Food Security Fellow Justice Baidoo on assignment in northern Ghana. Baidoo will work at the Los Angeles Times during the fellowship.

 

Journalists chosen for the fellowship Class of 2019 come from countries with independent news reporting environments that range from the near impossible, in China, to the incredibly dangerous, Afghanistan, to an environment with elements of both state control and menace, Russia.

The other three journalists in the six-month fellowship program come from Ghana, India and Moldova.  Three broadcasters from Macedonia will join the class this spring for the initial training.

The six fellows will spend five weeks learning at the Missouri School of Journalism from more than a dozen faculty, all professional journalists with extensive experience, and five months getting hands-on experience in top American newsrooms: Los Angeles Times, USA Today, Pittsburgh Post-Gazette, The Wall Street Journal, Minneapolis Star Tribune and Newsy. They’ll return with the skills and knowledge they need to become more effective journalists and leaders in their profession.

Justice Baidoo

Accra, Ghana

Joy News | Los Angeles Times

Baidoo  is an award-winning news videographer who works on documentaries for Joy News, one of Ghana’s most influential broadcasters. Baidoo will work on the staff of the new television news operation at the Los Angeles Times.

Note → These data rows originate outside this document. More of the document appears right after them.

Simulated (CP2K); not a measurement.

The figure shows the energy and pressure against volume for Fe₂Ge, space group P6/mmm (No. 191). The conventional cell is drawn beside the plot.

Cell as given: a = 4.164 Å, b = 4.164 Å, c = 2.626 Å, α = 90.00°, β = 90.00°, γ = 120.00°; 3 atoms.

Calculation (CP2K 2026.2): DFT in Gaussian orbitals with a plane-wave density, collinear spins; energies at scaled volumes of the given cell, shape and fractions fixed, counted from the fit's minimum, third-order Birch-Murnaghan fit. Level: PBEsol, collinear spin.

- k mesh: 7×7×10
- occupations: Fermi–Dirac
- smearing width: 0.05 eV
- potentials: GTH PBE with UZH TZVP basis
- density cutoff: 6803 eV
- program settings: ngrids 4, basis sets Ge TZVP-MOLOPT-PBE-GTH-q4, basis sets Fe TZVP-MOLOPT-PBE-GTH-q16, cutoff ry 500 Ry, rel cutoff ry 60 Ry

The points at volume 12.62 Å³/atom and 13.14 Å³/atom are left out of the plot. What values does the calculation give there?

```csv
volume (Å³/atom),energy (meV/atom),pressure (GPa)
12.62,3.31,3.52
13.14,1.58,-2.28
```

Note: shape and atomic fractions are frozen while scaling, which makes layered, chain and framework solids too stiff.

At Joy News, Baidoo’s multimedia stories focus on issues including health, climate change, environmental problems and food security. He is the recent winner of the Global Health Reporting contest from the International Center for Journalists.

His story on bad roads connecting farms in Ghana to markets won the Food Sustainability Media Award organized by the Thomson Reuters Foundation. He was selected to attend the Global Climate Reporting Program administered by the International Center for Journalists this year and was Ghana’s business journalist of the year in 2015 and 2016.

After a dilapidated school in rural Ghana collapsed and killed six children, “a series of stories I did moved the government and philanthropists to put up new structures for the entire community,” Baidoo said.

Baidoo is our second Food Security Fellow and will receive academic training along with hands-on training at MU and will spend a week at Danforth Plant Science Center.

Yan Zhang

Tianjin, China

Initium Media| USA Today

Zhang writes for Hong Kong’s largest native online media for Chinese readers worldwide. She formed The Initium’s reporting team from mainland China, reports on topics such as urbanization and economic reform and writes “what China’s officials didn’t want the world to know.”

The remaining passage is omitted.